KidLit TV is honored to reveal the book cover for
THIS IS TAP
Savion Glover Finds His Funk
written by Selene Castrovilla & illustrated by Laura Freeman
ABOUT THE BOOK
A bouncing picture book biography of the tap dancer behind the Happy Feet penguin, illustrated by the Coretta Scott King Illustrator Honor Winner of Hidden Figures.
This is a story about tap dancing, a distinctly American art form that blended English-Scottish-Irish clog dancing with African tribal dancing. And it’s about a boy, Savion Glover–who was born to feel the music—to dance and perform and invent. And to delight and awe audiences with the movements of his body.
Soul meets sole.
From that day on, Savion danced.
All the time. Not practicin’. Livin.
’Tippity, tippity, tappity, tappity, TROMP, TROMP, TROMP!

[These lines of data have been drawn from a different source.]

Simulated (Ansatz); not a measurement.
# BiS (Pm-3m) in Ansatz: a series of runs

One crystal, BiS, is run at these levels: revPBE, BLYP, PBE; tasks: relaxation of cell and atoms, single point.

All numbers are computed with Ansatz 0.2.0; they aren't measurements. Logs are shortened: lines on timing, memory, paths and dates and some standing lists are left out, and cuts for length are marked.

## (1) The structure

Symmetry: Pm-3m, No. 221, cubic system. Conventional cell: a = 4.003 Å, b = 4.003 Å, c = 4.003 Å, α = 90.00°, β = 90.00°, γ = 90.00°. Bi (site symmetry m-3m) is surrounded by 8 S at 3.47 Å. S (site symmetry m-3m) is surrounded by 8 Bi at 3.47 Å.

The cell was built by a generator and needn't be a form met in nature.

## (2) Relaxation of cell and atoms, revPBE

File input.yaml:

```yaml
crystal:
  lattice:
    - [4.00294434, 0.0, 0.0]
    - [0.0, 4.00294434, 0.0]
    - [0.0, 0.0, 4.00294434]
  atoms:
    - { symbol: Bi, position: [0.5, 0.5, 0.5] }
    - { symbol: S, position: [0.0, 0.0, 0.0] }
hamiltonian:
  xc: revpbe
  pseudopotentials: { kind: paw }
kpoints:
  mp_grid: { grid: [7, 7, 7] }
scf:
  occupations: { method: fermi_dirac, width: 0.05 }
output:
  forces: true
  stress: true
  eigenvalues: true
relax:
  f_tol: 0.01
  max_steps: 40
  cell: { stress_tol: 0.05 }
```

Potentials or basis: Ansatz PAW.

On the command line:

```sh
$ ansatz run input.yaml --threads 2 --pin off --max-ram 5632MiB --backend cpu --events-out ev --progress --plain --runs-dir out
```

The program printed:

Follow Savion’s journey as beats crescendos into a love of dancing as self-expression. This picture book biography creates music with words and story, and dance with color and composition. Child and parent can read the rhymes and onomatopoeia together while enjoying the bold artwork.
Savion Glover revitalized modern tap dancing with his jazz and hip-hop influenced “free-form hard core” style. From his appearances on Sesame Street and choreographing Happy Feet to his Tony award-winning musical Bring in ‘da Noise, Bring in ‘da Funk, Savion has inspired a new generation of tap dancers. Read more about his impact on music and dance in the afterword.
Feel the movement with bright, electric art from Laura Freeman, winner Coretta Scott King Illustrator Honor for Hidden Figures. Hear the music with Selene Castrovilla’s bouncing, bold rhymes. This is Tap! brings Savion’s exuberant story of creativity and passion to young readers.
A Junior Library Guild Gold Standard Selection
• Here’s an Exclusive Interview with Selene and Laura! •
Laura: I love that this book is about a male dancer. Did that fact influence you in choosing Savion as your subject?
Selene: Yes, it was my initial spark. My sons both danced, but the culture we lived in frowned upon them because dancing was considered “for girls.” I’m not sure how this happened– some of our greatest dancers are male! I took my sons to see Savion Glover perform and we were mesmerized. I had read interviews with him about how he always felt a rhythm inside, which he had to express. It hit me: I needed to write a book sharing both his amazing journey and his joy in dance. It celebrates the fact that dancing is for everyone!
Laura: I love how the words have so much rhythm, the words feel like they’re dancing! Can you talk about how you came up with those refrains?
Selene: Word play has been my favorite activity since childhood. I enjoy going through the thesaurus to find words that mean the same thing, but each has its own texture. For example, something that is breakable or delicate might be described as “brittle.” That’s a great word because you can feel how delicate it is. I love looking for the perfect words to describe sounds, movement and emotions. That’s how the idea for the refrains started—from my playing around with words. Time passed, and I woke up with one of the refrain lines clattering through my head. Eureka! Once I had that, I knew how to create them all. A key element was to reimagine word structures, evoking surprising and striking sounds that mimic dancing. It’s so important to embrace the creative process, which is like a flower seed sprouting, growing and blossoming.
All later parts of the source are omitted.